Small Banks Facing 'Regulatory Overload,' Yellen Says

WASHINGTON — Small banks are being crushed under the weight of regulations associated with the Dodd-Frank Act, Federal Reserve Chair Janet Yellen acknowledged Thursday, but regulators are working to reduce that burden.

"Small community banks really are suffering from regulatory overload," Yellen said during a Joint Economic Committee hearing. "We recognize how high the burdens are on community banks, and for our own part we are heavily focused on trying to tailor our regulations … [to] make life better for community banks, especially those that are well managed and have adequate capital."

Yellen cited the Fed's decision earlier this year to raise the small bank holding company asset threshold from $500 million to $1 billion, exempting banks under that level from certain capital rules. She also said the agency is trying to do more of its supervisory activities on smaller banks off-site and targeting exams toward riskier areas.

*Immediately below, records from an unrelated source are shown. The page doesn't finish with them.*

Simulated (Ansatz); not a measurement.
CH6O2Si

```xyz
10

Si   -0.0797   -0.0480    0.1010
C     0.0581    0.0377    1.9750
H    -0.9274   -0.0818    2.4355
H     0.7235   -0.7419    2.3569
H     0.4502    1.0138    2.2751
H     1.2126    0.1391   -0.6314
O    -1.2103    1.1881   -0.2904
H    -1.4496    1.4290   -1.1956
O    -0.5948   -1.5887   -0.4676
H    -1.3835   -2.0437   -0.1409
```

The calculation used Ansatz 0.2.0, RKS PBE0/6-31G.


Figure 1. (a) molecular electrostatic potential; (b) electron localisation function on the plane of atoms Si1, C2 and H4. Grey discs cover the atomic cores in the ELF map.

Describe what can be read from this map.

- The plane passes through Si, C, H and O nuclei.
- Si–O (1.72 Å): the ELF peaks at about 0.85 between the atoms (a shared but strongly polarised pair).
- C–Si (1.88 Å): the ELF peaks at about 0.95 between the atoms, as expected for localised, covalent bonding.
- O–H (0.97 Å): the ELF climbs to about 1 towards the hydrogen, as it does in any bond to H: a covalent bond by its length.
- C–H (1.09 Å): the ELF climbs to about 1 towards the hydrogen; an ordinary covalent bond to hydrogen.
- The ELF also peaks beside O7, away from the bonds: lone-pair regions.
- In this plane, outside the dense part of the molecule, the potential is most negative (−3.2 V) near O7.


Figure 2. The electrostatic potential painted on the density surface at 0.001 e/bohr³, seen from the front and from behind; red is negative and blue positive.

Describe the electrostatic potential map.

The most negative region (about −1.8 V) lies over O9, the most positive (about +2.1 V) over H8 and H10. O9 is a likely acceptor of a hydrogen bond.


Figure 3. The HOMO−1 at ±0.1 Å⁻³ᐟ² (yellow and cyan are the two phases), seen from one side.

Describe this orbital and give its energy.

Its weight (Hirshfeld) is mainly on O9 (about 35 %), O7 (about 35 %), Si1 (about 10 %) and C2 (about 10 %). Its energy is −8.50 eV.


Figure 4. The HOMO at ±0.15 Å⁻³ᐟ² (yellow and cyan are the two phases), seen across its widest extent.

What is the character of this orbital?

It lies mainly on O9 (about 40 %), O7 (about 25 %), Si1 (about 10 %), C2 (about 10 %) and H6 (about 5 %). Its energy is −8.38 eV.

The Fed chair noted that the banking regulators have been engaged for more than a year in a once-a-decade review of its rules related to capital, banking operations and the Community Reinvestment Act. That review, required under the Economic Growth and Regulatory Paperwork Reduction Act, will likely culminate in a report to Congress that will contain "a number of things that … will enable us to take steps that will be helpful," Yellen said.

Community banks have long bristled at what they view as an undue regulatory burden placed on them by Dodd-Frank, requiring smaller banks to comply — and demonstrate compliance — with capital, trading and business practice rules that are more appropriately aimed at larger and more complex institutions. The Fed and other bank regulators have said that they tailor their rules in such a way as to make that burden as light as possible, but concerns persist that rules are making small banks less profitable and are exacerbating the years-long trend toward consolidation.

Yellen further illustrated that push for tailoring in describing two of the Fed's most recent rules, the global systemically important bank surcharge rule finalized in July and the recently proposed total loss-absorbing capacity rule. She said both rules were specifically aimed only at the eight largest U.S. banks — the banks that pose the largest systemic risk and that Congress had in mind when drafting Dodd-Frank.

"In our regulations we are trying to make sure that community banks — that not systemic, are not responsible for financial crisis — are not going to be hit with all of those regulations," Yellen said. "But I do think it is critically important that the very largest, the most systemic organizations need to be safer and sounder. They need to have more capital; they need to have more liquidity."